Sly and the Family Stone : There’s a Riot Going On
The music of Sly and the Family Stone is still as much ahead of its time today as it was when they emerged in the psychedelic metropolis of the Bay Area. They were a group of mixed races and genders who had managed to combine all musical and social trends of the era into their sound with a strong backbone of soul and funk. They preached good times, good vibes, and free love as all of their counterparts had done in that day and age. I may not have yet been born back then but I think I can say that it was an enchanted time to be alive just as long as you weren’t a war mongering square. Having released such groundbreaking and towering albums as Dance to the Music and Life, the band had even been an essential part of the Woodstock festival, providing a memorable set that will be remembered for ages to come. But as fast as the ’60s came in, they had left on a sour note. Enter December 1969. The Rolling Stones had put on a free festival at the Altamont racetrack, which was expected to be the Woodstock of the west coast. Having hired the Hell’s Angels to provide their security, things went awry, resulting in an outbreak of violence and the death of a fan. The dream was dead and the ’60swere over.

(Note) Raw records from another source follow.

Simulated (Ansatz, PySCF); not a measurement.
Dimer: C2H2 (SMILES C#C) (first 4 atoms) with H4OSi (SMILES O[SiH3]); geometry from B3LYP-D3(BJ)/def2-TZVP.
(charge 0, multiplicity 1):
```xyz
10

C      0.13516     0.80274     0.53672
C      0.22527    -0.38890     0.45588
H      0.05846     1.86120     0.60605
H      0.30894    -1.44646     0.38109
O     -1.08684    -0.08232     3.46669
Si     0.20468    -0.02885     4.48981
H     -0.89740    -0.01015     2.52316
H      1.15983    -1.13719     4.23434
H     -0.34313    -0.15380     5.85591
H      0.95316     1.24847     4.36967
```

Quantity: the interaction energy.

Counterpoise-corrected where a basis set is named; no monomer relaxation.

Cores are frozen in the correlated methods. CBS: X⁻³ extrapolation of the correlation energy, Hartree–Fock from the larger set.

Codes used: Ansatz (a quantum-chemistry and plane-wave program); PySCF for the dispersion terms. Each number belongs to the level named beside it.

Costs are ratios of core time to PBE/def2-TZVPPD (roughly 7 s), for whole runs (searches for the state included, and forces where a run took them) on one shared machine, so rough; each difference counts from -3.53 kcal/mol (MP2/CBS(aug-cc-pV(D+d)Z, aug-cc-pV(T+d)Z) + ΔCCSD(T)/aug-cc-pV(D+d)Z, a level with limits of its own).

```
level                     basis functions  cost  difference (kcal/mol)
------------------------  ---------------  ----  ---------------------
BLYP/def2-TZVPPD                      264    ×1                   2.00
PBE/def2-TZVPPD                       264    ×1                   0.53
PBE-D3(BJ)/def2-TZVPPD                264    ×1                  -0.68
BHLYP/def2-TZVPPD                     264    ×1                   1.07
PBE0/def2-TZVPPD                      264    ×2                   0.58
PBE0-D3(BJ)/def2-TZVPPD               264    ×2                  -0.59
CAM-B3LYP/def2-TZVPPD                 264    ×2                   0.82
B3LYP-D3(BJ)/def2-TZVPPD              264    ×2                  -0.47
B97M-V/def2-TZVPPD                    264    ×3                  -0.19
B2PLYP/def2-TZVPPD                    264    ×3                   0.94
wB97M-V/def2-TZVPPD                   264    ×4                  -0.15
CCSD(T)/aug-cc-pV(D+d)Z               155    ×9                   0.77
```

By the time the ’70s had come around, even leader Sly Stone wasn’t exempt from feeling the bleakness of a shattered era. Four student protesters had been gunned down at Kent State, America was sinking deeper into the hole of the Vietnam War by entering Cambodia, and minorities had not been seeing the promising results that they had envisioned almost a decade earlier during the civil rights movement. Any form of hope in America had all been pretty much dead. This nation was (and still is) anything but progressive. And Sly Stone had vented all of his frustration and disappointment on the 1971 release There’s a Riot Goin’ On.
In the process of making the album, Sly had been sinking deeper into his world of copious narcotic abuse by adding large amounts of PCP to his daily intake of various other substances. What was originally going to be titled The Incredible and Unpredictable Sly and the Family Stone had nonetheless turned out to become the masterpiece There’s a Riot Goin’ On. Sly had recorded the album in a Bel Air mansion that was inhabited by large groups of coattail riders, groupies, drug-dealers and an insane pit-bull named Gun who would attack anybody that was wearing a hat. The sound on Riot had taken a very dramatic turn to say the least. On their previous effort Stand!, the Family Stone had clearly expressed an optimistic social commentary in all of their lyrics. By the time Riot rolled around, the vibe was centered around the sourness of awful things had come to be. But it was all expressed in some good tunes to say the least.
The first two tracks on the album are probably the cornerstone of what the listener had expected to hear when they first laid the platter on their turntable. The opener “Luv N Haight” was the epitome of the “soul-rock” sound. Their was a substratum of friction that can be felt as the verses were sang. One verse even shows semblance of drug use in the form of “feel so good/don’t wanna move.” Anybody who did the scores to porno flicks in the seventies owes a huge debt of gratitude to this song and its bubbly fixtures. Sly & Co. didn’t skimp when it came to the solid funk purls of the old school electric pianos on the graceful melodies of “Just Like a Baby.”
The band had even jacked up the drama of psychedelic soul as the importance of artists being true to themselves is expressed on “Poet.” An almost loungy atmosphere is brought about with Sly’s yodeling alongside the bluesy harmonica flow of “Spaced Cowboy,” which, in and of itself, goes of into Grateful Dead-like acid jam mode. This band was even capable of capturing the aura of urban America with all of its sounds. “Family Affair” remains one of the greatest grooves in the history of recorded music. It has been a staple of every backyard barbecue and family reunion for the past three decades.
Not only had Sly been perplexed by the woes of society but he also managed to express his disappointment in people as well. “Brave and Strong” may fall into a foreshadowing ambience of sound in the background but the lyrical content of the song can seem to be a mix of the messages conveyed in Sam Cooke’s “Mean Old World” and Bob Marley’s “Get Up, Stand Up.” What little shred of joyous hope that the Family Stone had during the ’60s popped it’s head up on the semi-uplifting melodies of “(You Caught Me) Smilin.”
After Riot, which happens to be the most expensive album in the band’s catalog, Sly had a last helping of success with the friendlier Fresh! in 1973 and on Small Talk in 1974. By the mid-to-late ’70s Sly and the Family Stone had pretty much disintegrated, Stone entering a reclusive world of drug addiction and remaining hidden from the light to this day. I think one of the guys from Ween said it best when he claimed that Sly Stone is the only man who can save music in this day and age. Wishful thinking usually doesn’t pay off in the long run, but sometimes it’s all we have.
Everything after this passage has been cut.